It was only six years ago that Toronto selected 6-foot-5 Frederik Gauthier at 21st overall, leaving players like Shea Theodore and Andre Burakovsky to be taken just a few picks later. Two years before that, in 2011, management used their 22nd overall pick on Tyler Biggs, who went on to have a relatively successful career in the ECHL. They also took 6-foot-4 Russian winger Yegor Korshkov at 31st overall in 2016, while 5-foot-7 Alex DeBrincat was taken 39th. DeBrincat scored 41 goals this season while Korshkov has yet to play a game in the NHL.
The issue of drafting size is not just a Leafs phenomenon; it is still practiced by a large percentage of the league. On the other hand, look at a team like the Tampa Bay Lightning who have built their roster largely by drafting skilled players regardless of size. This is the philosophy that the Maple Leafs should employ and with Dubas at the helm, it seems likely that they’ll value skill above all else moving forward.
Draft For Need
The old adage says, you should always draft the best player available regardless of position or organizational need. High-end talent is the most valuable asset in the NHL and once you have that, you can either build around it or use it to trade for other valuable pieces.
This philosophy applies to first-round draft picks, but when you get into the second round it becomes difficult, if not impossible, to discern between players of similar talent levels. This is why you’ll never see two identical draft rankings after the first 10-15 picks or so. One analyst may have a certain player at 30 while another may have that same player at 50 or 60 – it’s the unpredictable nature of the draft.
When there’s no such thing as selecting the “best player available” anymore, it becomes more acceptable to draft based on position, especially when you believe that you can develop that player to fit your organizational needs. In terms of their NHL roster and organizational depth, the Maple Leafs are particularly shallow at centre, left wing, and right defence. Don’t be surprised if they throw most of their darts at those positions this weekend.

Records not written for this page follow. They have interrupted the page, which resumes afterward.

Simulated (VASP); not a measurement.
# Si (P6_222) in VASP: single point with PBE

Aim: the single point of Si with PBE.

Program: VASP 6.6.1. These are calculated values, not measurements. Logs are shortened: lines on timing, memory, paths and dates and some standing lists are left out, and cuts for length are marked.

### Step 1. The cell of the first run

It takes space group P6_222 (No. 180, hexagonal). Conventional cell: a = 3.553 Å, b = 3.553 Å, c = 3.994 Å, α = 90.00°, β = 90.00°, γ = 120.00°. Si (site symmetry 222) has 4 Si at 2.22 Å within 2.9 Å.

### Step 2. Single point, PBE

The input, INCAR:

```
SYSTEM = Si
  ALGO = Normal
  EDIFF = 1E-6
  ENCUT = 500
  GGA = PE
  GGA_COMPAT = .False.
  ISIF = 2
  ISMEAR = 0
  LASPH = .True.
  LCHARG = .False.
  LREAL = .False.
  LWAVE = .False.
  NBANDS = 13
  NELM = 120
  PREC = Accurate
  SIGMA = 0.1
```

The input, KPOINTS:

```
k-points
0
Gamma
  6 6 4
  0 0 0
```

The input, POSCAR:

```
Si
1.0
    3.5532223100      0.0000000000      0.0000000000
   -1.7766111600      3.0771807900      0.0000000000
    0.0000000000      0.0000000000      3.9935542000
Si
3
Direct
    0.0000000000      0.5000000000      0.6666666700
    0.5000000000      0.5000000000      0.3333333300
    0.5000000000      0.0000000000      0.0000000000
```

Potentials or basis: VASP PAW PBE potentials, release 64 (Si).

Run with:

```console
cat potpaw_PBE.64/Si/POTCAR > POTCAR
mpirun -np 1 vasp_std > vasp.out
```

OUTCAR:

What Can You Get With a Second-Round Pick?
What kind of player can the Maple Leafs expect to find with their 53rd overall pick?
Elite talent is generally found in the first 10-15 picks of any given draft, but it’s the teams that can hit on the later picks that usually boast deeper lineups. According to a study from TSN, 44 percent of second-round picks will become “successful NHLers” with at least 50 career games. While the odds are somewhat stacked against Toronto in terms of finding an impact player, there are plenty of recent examples of legitimate NHLers selected around 53rd overall.
Recent Picks Around 53rd Overall
I scoured the results of each draft since 2010 and found a number of impact or even elite players that were selected right around 53rd overall:
- Nashville Predators selected Samuel Girard at 47th in 2016
- Calgary Flames selected Rasmus Andersson at 53rd in 2015
- St. Louis Blues selected Vince Dunn at 56th in 2015
- Anaheim Ducks selected Brandon Montour at 55th in 2014
- Washington Capitals selected Madison Bowey at 53rd in 2013
- New Jersey Devils selected Damon Severson at 60th in 2012
- Ducks selected William Karlsson at 53rd in 2011
- Tampa Bay Lightning selected Nikita Kucherov at 58th in 2011
- Minnesota Wild selected Jason Zucker at 59th in 2010
Of course, it’s important to remember that these picks are all outliers: you can’t expect to find a Kucherov or Zucker in the second round. However, it does illustrate the fact that high-end talent is always available; it’s just a matter of good scouting and valuing the right attributes.
Toronto’s History of Second-Round Picks
I also looked at Toronto’s recent history in the second round over the last few years. They haven’t drafted anyone who’s evolved into a star or even a successful NHLer just yet, but each player on the list has potential.
- Sean Durzi (RD) at 52nd in 2018
- Eemeli Rasanen (RD) at 59th in 2017
- Carl Grundstrom (LW) at 57th in 2016
- Jeremy Bracco (RW) at 61st in 2015
With so many options, it’s nearly impossible to predict who the Maple Leafs might draft at 53rd overall, but if we add up all the elements, we can reach a rough estimation: Assuming they follow the philosophies of drafting for skill and need, they’ll be looking for a talented centre, left winger, or right-handed defenceman.
Referencing the 2019 draft rankings from THW’s very own Ryan Pike, here are a few players that would fit the Maple Leafs’ needs.
Ranked 34th overall by Pike, Honka would be considered a best-case scenario if he fell to the Leafs. The right-handed Finnish defenceman is slightly undersized at 5-foot-10 and 176 pounds but possesses exceptional skating, puck-handling, and overall offensive upside. According to Pike, Honka, “has the skillset of a top-two rounder, but his lack of size and commitment to playing a 200-foot game may land him somewhere in the third or fourth round.”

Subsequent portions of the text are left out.